Kubernetes has always enabled users to manage applications by defining the desired state and employing Controllers to ensure that the actual state matches the defined state as closely as possible. This defined state, actual state methodology is powerful for both developers and operations. Developers can define the state that they want, hand it off to an operator as a YAML or JSON file, and the operator can then instantiate the application in production with the exact same definition.

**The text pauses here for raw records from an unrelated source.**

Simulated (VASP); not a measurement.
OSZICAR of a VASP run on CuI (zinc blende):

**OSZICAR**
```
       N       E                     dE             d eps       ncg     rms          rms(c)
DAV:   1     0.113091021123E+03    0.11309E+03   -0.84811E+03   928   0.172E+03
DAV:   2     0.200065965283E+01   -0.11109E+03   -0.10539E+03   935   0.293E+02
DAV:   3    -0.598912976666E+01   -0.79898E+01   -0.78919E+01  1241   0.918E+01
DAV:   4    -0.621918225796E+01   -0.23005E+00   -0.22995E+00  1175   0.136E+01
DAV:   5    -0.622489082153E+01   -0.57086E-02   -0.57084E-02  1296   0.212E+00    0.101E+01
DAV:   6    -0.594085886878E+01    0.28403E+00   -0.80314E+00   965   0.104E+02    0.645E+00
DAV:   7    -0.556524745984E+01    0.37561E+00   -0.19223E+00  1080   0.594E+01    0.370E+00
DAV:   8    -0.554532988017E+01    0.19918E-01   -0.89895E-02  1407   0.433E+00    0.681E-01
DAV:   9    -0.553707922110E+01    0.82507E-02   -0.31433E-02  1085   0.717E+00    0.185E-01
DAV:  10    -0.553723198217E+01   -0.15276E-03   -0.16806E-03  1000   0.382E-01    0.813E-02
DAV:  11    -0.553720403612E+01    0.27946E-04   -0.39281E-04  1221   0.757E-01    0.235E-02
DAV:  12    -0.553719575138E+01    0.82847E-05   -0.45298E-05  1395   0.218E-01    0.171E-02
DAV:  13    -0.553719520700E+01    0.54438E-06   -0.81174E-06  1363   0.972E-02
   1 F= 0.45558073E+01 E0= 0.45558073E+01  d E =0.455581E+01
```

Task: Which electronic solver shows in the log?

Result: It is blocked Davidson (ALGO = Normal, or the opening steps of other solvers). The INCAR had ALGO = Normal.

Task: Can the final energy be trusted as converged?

By using Operators in the platform, OpenShift 4 brings the defined state, actual state paradigm to managing RHEL CoreOS and CRI-O. The task of configuring and versioning of the operating system and container engine is automated by what’s called the Machine Config Operator (MCO). The MCO vastly simplifies the cluster administrator’s job, by handling the last mile of installation as well as day two operations in a completely automated fashion. This makes OpenShift 4 a true cloud platform. More on this later.
Users have had the option to use CRI-O in OpenShift since version 3.7 as Tech Preview and 3.9 as Generally Available (supported). Red Hat has also been running CRI-O for production workloads at scale in OpenShift Online since version 3.10. This has given the CRI-O team a lot of experience with running containers at scale in large Kubernetes clusters. To get a basic idea of how Kubernetes uses CRI-O, take a look at the following architectural drawing. .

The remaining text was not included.